It was once remarked of Marian McPartland that she had three strikes against her in striving for acceptance as an authentic jazz artist: she was British, white, and a woman. If any of those factors was in fact a handicap, she lost little time in proving her ability to overcome all such prejudices.
Born Marian Margaret Turner, in Windsor, England, the descendant of a long line of musicians, Marian came from a very proper British family; she studied violin for five years and won a scholarship to the Guildhall School of Music. After transferring her interest to the keyboard, she made her professional debut in a piano team variety act. The other pianist was Billy Mayerl, strictly a pop artist, but like George Shearing before her, Marian was exposed via records to the sounds of the great American jazz soloists.

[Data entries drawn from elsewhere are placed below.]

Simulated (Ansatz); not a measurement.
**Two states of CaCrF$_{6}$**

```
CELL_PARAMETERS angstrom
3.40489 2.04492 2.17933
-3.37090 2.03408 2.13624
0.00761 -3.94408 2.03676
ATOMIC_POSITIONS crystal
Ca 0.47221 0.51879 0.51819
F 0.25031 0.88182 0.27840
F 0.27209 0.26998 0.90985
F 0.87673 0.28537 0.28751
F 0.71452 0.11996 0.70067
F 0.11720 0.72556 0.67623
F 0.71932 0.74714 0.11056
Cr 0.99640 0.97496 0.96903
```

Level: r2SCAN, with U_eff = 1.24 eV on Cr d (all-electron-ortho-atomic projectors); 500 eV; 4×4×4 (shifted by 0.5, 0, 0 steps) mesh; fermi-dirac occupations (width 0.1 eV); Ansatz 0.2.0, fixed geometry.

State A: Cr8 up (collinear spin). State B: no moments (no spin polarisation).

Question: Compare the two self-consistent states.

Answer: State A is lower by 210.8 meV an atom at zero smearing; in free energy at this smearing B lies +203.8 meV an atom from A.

During World War II, she toured with an entertainment unit for the British equivalent of the USO. After D-Day she met a GI named Jimmy McPartland, a trumpeter who was in a USO unit in France. Following their marriage in Aachen, Germany, they both took part in a show for General Eisenhower in Paris. Marian arrived in the U.S. as a war bride. Using her stage name, Marian Page, she started a combo with Jimmy. Musically they were an odd couple, he a symbol of the early Dixieland school, she a product of the generation that soon embraced bebop. After they had worked together for a few years, Marian formed her own trio in 1951. It was not long before fellow-pianists heard in her a musician whose harmonic skill and rhythmic acuity continued to grow.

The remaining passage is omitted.